Risky world? Time to study abroad
Outbreaks of terror, war and violence catch most of us off-guard. Unrest surprises. “We didn’t know how bad the situation had gotten”... “it seems like such a peaceful district”... “feelings were a lot stronger than we thought”... “that’s a whole section of the Internet I don’t know anything about”...
Informed citizens are just as critical for preventive action and timely warning as informed leaders. Well-thought-out, engaged education abroad trains both. To illustrate this, here are some cases drawn from IFE student experiences in a recent hot spot: Brussels, Belgium.
Catherine, a student of International Relations, enrolled in IFE’s Brussels Field Study and Internship Program as a way of pursuing her specialization in security studies abroad. For field experience Catherine worked as an intern with the European Strategic Intelligence and Security Center, an independent think tank and watch service founded and operated by a former intelligence officer. As it happens, the so-called Arab Spring broke out on her watch. The ringside seat she had as she drafted nearly-real-time briefings on what was going on in Egypt led her to an idea for research: apply her IR theory background to an analysis of what to expect next. The resulting article, “Four Possible Outcomes when Revolution Overtakes a Sultanist Regime: The case of Egypt” is just the sort of academic gain that can be realized by a rigorous approach applied in a hands-on setting. It’s also the type of training that builds an informed citizenry.
Fast forward a few months and Nathaniel, a religion major, shows up at IFE in Brussels wanting to learn more about Islam in Europe. Working full-time with the Center for Equal Opportunity and against Discrimination, a combined research and activist center, Nathaniel began closely following the national debate on full veils and constitutional reform. His research for the Center led him to conduct in-depth interviews with a dozen local actors including Islamic community groups, sounding out their various points of view on observance, culture and integration. Nathaniel’s findings have lost none of their pertinence in the light of recent traumatic events; true integration involves an effort by the majority population as well. Stigmatization may have the opposite effect of the one desired, breeding separation and radical communitarist reactions. Readers of his work would have been less taken by surprise by events since.

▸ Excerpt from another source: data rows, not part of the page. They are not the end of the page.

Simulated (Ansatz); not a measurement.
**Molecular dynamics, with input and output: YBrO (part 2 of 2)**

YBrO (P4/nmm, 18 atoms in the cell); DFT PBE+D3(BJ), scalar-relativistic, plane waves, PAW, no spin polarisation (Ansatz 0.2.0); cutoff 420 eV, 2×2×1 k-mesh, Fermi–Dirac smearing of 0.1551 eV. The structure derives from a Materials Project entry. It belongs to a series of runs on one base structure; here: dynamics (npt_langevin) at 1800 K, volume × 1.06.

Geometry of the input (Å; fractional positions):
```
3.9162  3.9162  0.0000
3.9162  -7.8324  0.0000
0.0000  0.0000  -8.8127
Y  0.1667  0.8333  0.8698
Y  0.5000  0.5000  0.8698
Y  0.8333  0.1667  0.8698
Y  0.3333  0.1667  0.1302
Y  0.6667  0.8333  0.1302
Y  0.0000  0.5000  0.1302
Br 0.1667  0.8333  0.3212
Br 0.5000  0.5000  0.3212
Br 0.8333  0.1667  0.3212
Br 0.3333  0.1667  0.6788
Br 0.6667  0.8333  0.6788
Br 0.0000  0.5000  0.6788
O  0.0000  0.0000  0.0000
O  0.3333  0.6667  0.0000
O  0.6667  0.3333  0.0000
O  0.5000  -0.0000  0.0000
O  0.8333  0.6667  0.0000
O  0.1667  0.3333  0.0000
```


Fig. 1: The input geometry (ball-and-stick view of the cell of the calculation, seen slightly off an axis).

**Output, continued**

A year later, with refugee and migration questions not yet on the front page in Europe, IFE student Rebecca, majoring in history and political science, takes up duties as an assistant researcher at Belgium’s Egmont Institute, otherwise known as the Royal Institute for International Relations. Exposed to many diplomatic events, issues and actors, Rebecca brought her research to bear on what she and her advisors felt was a crucial, basic question: identity crisis in Europe. Rebecca took a historical look at European identity from the beginning of European integration. Read in 2016 her conclusion seems downright prophetic: “IF the EU focuses its efforts on the development of a European identity based on, for example, a sense of multiculturalism and diversity, it will be closer than ever to the level of integration many seek.” With this statement, Rebecca neatly captures not only the problem as it has bloomed since, but also the best basis for a European solution.
Still more recently, just before Mollenbeek became a household term, an IFE student, working in a socio-political research center, analyzed the problem of economic integration, using the Moroccan population of Brussels as a case study. In the last few months, another IFE student, working with a leading Belgian NGO working with immigrant families for their integration, was led to reflect on how such agencies, even with the best of intentions and policies, can unwittingly reinforce feelings of exclusion. No diagram needed to understand the crucial importance of this sort of analysis for understanding and responding adequately to the current malaise.
In fact, the lessons learned – and taught – by these student researchers find additional value beyond the Belgian case, as they and we go on to reflect on Europe, and on events in our own countries including the US.